SQLite Forum

Unexpected Expression Result by FULL OUTER JOIN
Login

Unexpected Expression Result by FULL OUTER JOIN

(1) By Jinsheng Ba (bajinsheng) on 2022-06-20 07:29:29 [source]

The second SELECT should not return empty as the expression 1 IS TRUE should be evaluated true.

CREATE TABLE t0 (c0, c1 UNIQUE);
CREATE TABLE t1 (c0);
CREATE TABLE t2 (c0, c1);
CREATE TABLE t3 (c1);
INSERT INTO t0(c0, c1) VALUES (2, 1);
INSERT INTO t2 (c1) VALUES ('x');
CREATE INDEX i0 ON t0(c0) WHERE c1 ISNULL;
ANALYZE main;

SELECT * FROM t3 LEFT OUTER JOIN t1 INNER JOIN t0 ON (t1.c0 IN (t3.c1)) FULL OUTER JOIN t2 WHERE 1; -- |||||x
SELECT 1 IS TRUE FROM t3 LEFT OUTER JOIN t1 INNER JOIN t0 ON (t1.c0 IN (t3.c1)) FULL OUTER JOIN t2; -- {} Empty result

Environment:

Version: 3.39.0 (Unreleased)

Commit ID: 11162446

(2) By Chris Locke (chrisjlocke1) on 2022-06-20 08:10:07 in reply to 1 [link] [source]

Does sqlite support full outer join? omitted.html would suggest it doesn't? https://www.sqlite.org/omitted.html

(3) By ddevienne on 2022-06-20 08:12:34 in reply to 2 [link] [source]

The key part is in bold below:

Version: 3.39.0 (Unreleased)

(4) By Ryan Smith (cuz) on 2022-06-20 09:09:16 in reply to 1 [link] [source]

the expression 1 IS TRUE should be evaluated true

Strange - is this an actual rule in the documentation?
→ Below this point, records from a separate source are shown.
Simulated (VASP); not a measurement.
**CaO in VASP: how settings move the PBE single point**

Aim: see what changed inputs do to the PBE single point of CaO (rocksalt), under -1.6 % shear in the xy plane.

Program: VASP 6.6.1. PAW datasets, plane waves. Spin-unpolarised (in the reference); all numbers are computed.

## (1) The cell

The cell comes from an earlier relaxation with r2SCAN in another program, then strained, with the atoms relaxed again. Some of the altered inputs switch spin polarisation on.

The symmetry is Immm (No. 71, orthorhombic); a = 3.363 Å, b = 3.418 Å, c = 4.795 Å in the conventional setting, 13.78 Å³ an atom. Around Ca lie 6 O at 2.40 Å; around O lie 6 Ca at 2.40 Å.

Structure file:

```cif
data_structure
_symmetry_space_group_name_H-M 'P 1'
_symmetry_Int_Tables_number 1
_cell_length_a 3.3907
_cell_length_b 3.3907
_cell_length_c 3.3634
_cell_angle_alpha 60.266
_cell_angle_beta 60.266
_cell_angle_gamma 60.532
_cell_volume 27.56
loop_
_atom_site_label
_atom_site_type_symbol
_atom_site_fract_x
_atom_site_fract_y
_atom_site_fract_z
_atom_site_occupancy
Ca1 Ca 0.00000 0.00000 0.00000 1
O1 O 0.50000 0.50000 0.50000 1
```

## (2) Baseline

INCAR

I always thought that "IS" was a more strict check than "=" so that TRUE might semantically equal 1, but they are technically not the same type of thing (Boolean vs. Integer) which IS should evaluate as a mismatch, I thought.

Meaning:

  • (NULL = FALSE) --> FALSE
  • (NULL = NULL) --> FALSE
  • (NULL IS NULL) --> TRUE
  • (1 = TRUE) --> TRUE
  • (1 IS TRUE) --> FALSE
  • (1 IS 1) --> TRUE

I can see that in older SQLites "1 IS TRUE" definitely evaluated to TRUE, so I'm not questioning the veracity of the statement, more if the convention is correct and documented somewhere.

(5) By ddevienne on 2022-06-20 09:51:38 in reply to 4 [link] [source]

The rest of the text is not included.